Stevens did issue a brief apology for Gonell during his rant Friday, saying that he “didn’t mean to make Gonell feel frustrated and ineffective.” As WUSA noted, however, Stevens failed to pronounce Gonell’s name correctly.
McFadden said Stevens’ speech lacked remorse and told the defendant that his actions during the January 6 riots were “among the most embarrassing,” reported ABC‘s MacFarlane.
“Any American of good conscience should be outraged by your treatment of these officers,” McFadden added.
McFadden also presided over the sentencing of David Mehaffie, 63, of Kettering, Ohio, last month for charges related to the attack on the Capitol. Prosecutors said Mehaffie had traveled with Stevens to Washington, D.C., alongside 25-year-old Patrick McCaughey of Ridgefield, Connecticut.

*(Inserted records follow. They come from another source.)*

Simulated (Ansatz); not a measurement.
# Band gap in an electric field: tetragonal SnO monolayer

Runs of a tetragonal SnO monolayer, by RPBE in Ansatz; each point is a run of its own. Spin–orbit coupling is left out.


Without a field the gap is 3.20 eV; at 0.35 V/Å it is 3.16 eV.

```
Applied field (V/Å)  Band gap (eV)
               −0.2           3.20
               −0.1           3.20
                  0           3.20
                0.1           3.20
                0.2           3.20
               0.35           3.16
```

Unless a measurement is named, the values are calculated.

Mehaffie was sentenced to 14 months in prison. McCaughey is scheduled to be sentenced next month, reported WUSA.
More than 1,000 people have been arrested in relation to the January 6 attack. As of Friday, the Department of Justice reported that more than 320 had been charged with “assaulting or impeding law enforcement.”Newsweek has emailed Stevens’ defense attorney, Lauren Cobb, for comment.